Hi people

I am looking at the class given (FitMrq) for Levenberg Marquardt least squares minimization and I am confused at to why the function input is not defined as a templated functor, like in other nr3 structs that require function inputs. Does anybody know if there is a reason for this?

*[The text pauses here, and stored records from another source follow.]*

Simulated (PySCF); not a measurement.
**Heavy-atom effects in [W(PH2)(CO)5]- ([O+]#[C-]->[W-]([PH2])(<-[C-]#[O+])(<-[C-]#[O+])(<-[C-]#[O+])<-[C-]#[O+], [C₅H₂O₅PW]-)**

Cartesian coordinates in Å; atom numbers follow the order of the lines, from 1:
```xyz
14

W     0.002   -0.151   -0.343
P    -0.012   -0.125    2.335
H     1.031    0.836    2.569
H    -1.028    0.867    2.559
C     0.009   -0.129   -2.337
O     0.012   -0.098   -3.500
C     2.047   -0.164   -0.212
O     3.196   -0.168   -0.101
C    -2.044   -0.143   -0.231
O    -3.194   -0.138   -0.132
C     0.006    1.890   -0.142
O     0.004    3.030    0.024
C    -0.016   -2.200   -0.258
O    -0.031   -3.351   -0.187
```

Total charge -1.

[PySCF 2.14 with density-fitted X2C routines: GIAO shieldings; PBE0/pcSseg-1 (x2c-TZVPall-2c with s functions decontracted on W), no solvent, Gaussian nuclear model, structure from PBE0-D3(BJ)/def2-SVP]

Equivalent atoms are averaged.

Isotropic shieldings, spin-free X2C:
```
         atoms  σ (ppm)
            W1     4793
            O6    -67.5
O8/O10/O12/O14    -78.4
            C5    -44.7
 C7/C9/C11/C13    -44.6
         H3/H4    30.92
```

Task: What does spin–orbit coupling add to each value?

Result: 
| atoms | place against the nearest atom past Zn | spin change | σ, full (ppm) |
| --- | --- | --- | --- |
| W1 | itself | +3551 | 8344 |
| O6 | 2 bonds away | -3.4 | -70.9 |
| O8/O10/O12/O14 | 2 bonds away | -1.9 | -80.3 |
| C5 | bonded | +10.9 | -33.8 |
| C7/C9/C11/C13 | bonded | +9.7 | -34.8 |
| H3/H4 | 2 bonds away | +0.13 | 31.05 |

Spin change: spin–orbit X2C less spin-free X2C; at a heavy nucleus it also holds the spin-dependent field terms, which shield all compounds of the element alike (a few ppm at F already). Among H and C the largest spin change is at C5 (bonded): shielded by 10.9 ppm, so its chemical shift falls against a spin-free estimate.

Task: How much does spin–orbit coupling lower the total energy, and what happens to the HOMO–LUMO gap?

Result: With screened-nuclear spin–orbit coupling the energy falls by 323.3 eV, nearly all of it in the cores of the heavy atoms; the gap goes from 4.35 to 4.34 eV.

The constructor looks like:

FitMrq(VecDoub_I &xx, VecDoub_I &yy, VecDoub_I &ssig, VecDoub_i &aa, void funks(const Doub, VecDoub_I &, Doub &, VecDoub_O &));

when I think it should look like

template <class T>
FitMrq(VecDoub_I &xx, VecDoub_I &yy, VecDoub_I &ssig, VecDoub_i &aa, T &funks);

Its a right royal pain to use it in the way given, because it is just a function and I would have to write a function that accessed a struct anyway, making it too complicated, so I want to modify the code as given in NR3 to the templated code.

Please let me know your thoughts on this, as I would appreciate any feedback.

Will Handler

Hi

I have not implemented this myself, but I think you should be able to do what you suggest below, at least in concept.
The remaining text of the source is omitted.